With regards to JS, the performance improvements did actually happen...


> I don't get why it seems like languages are designed for convenience then later down the road billions of hours are spent trying to get better performance.

It's a tradeoff - what are you trying to accomplish, and what would you rather spend your time doing?

More flexible languages are often also more expressive and have better tooling (e.g. for a CRUD app it's hard to find something nicer than Django / Rails), but tend to be slower. The other end of the spectrum is more performance-oriented languages where everything is way more verbose, and has low expressiveness, there's a lot of boilerplate, writing any code that does something relatively simple is more onerous. So depending on what phase of development you're in and what you're doing, the "obvious" choice can be different. And as companies grow and mature, those goals also shift.

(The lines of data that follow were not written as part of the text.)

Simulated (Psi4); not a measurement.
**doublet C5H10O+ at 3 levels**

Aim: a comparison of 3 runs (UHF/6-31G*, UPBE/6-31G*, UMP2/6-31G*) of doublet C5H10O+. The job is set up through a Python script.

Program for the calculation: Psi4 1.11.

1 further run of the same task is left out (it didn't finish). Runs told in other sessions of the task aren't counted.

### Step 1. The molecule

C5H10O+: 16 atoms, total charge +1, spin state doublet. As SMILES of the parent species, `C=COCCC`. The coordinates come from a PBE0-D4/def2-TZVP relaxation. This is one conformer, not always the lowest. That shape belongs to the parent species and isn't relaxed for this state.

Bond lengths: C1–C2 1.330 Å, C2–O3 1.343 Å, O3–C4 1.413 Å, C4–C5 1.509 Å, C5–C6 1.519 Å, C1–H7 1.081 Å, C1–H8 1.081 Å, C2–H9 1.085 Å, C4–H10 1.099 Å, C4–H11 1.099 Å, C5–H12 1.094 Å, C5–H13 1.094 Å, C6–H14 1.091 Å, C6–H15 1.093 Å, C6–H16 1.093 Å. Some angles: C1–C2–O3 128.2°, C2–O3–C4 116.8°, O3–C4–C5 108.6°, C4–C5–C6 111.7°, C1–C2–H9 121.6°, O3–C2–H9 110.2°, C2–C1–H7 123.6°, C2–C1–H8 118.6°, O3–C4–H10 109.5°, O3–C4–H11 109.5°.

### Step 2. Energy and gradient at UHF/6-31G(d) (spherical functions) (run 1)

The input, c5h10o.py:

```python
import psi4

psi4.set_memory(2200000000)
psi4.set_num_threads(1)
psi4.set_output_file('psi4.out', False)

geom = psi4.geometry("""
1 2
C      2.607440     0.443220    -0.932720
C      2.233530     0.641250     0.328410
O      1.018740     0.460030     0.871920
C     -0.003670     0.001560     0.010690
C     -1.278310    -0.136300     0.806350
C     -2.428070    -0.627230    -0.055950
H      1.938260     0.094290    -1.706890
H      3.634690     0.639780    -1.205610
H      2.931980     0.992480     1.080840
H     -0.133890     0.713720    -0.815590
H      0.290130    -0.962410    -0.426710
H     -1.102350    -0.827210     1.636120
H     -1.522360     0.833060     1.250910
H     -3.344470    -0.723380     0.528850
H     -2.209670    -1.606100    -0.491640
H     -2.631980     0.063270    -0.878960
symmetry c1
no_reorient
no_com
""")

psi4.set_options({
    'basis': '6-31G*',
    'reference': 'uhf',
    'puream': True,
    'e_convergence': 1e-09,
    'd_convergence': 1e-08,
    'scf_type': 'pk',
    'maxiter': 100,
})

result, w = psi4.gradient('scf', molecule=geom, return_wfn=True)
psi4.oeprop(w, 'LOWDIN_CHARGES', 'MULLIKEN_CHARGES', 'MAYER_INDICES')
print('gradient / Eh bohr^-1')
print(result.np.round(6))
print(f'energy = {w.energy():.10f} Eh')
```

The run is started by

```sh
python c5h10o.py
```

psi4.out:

Granted, that gap is closing with compiled / systems languages getting more and more expressive (Rust, Nim, Go?, C++11/17?), but it's also closing with scripting languages getting faster (very blanket statements here).

The fact that python, and some Java, but decidedly not C++, is the de-facto standard tool for the scientist these days should give you pause. Machine learning, gpu computing stuff, large scale data processing with spark - you can all do it with python. Sure, it's all C and Fortran and Java behind the scenes, but who cares? No one wants to bother with that if they can avoid it. They just need to get their job done.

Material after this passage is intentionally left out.